GPU jobs

Here is a short guide to schedule GPU jobs on the HPC (High Performance Computer).

As the joltik cluster is still in pilot, this info can change. I will update this as soon as I know the changes. A complete guide to the HPC can be found here https://hpcugent.github.io/vsc_user_docs/pdf/intro-HPC-linux-gent.pdf

Make sure you have a HPC account

Goto https://account.vscentrum.be/ and upload your RSA key (it should be in ~/.ssh). See SSH key if you have no ssh RSA key.

Wait until you get a confirmation e-mail. (more info @ https://hpc.ugent.be/userwiki/index.php/User:VscRequests)

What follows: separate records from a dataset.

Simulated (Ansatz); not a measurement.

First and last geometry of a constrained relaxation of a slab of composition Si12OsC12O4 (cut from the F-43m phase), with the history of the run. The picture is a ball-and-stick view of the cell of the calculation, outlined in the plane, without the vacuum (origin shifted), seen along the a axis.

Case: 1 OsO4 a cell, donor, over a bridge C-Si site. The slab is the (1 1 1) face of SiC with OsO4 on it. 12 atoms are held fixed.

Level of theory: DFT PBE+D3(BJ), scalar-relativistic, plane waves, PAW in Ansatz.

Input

Check if you can login into the HPC

telin$ ssh {vsc_account_number}@login.hpc.ugent.be
hpc$ exit

replace with the {vsc_account_number} you have been appointed eg. vsc40053@login.hpc.ugent.be.

Transfer your code to the HPC

telin$ scp -r {name_of_directory} {vsc_account_number}@login.hpc.ugent.be:

Check if any of the GPU’s is available on the cluster

telin$ ssh {vsc_account_number}@login.hpc.ugent.be
hpc$ module swap cluster/joltik
hpc$ pbsnodes |grep -B1 "state ="
node3300.joltik.os
    state = job-exclusive
--
node3301.joltik.os
    state = job-exclusive
--
node3302.joltik.os
    state = mixed
--
node3303.joltik.os
    state = completing
--
node3304.joltik.os
    state = job-exclusive
--
node3305.joltik.os
    state = draining
--
node3306.joltik.os
    state = draining
--
node3307.joltik.os
    state = free
--
node3308.joltik.os
    state = free
--
node3309.joltik.os
    state = free

As you can see some nodes are occupied (job-exclusive), some have some GPU’s free (mixed), some are getting ready or are going to maintaince mode (draining) and some can be free. If there is not 1 node which is free or mixed you will have to wait and cannot start your GPU job right away. It will be queued until 1 node will be available again and other jobs are drained.

Make a job file

In this example we will test the GPU with a python Torch script.

hpc$ cat >py.py <<EOF
import torch
print('Is Cuda Available? :',torch.cuda.is_available())
a=torch.rand(3,3).cuda()
print('Tensor a:', a)
print('Calculated Tensor a*a: ', a*a)
EOF

And create the job file:

hpc$ cat >Python_batch.sh <<EOF
#!/bin/bash
#PBS -l walltime=71:40:0
#PBS -l vmem=30gb
#PBS -m abe
module swap cluster/joltik
module load CUDA/10.1.243
module load PyTorch/1.2.0-fosscuda-2019.08-Python-3.7.2
python py.py
EOF
hpc$ chmod +x Python_batch.sh

We mention in the header the maximum running time to be 71 hours and 40 minutes, we will use a maximum of 30GB of RAM and will output the results and errors in files. The .sh file should be executable.

Put it in the batch scheduler

hpc$ qsub -l nodes=1:gpus=1 ./Python_batch.sh

We use 1 node and 1 GPU to run our job.

Check the queue

hpc$ watch qstat -n

You can see the status of your job: Q = queued, R = running, C = completed and which node it is running. You can even login to your running node with ssh (from within the HPC login node).

Check your results

The output will be saved in a file ending with .o[job_number] and .e[job_number] if you have any errors for running your batch.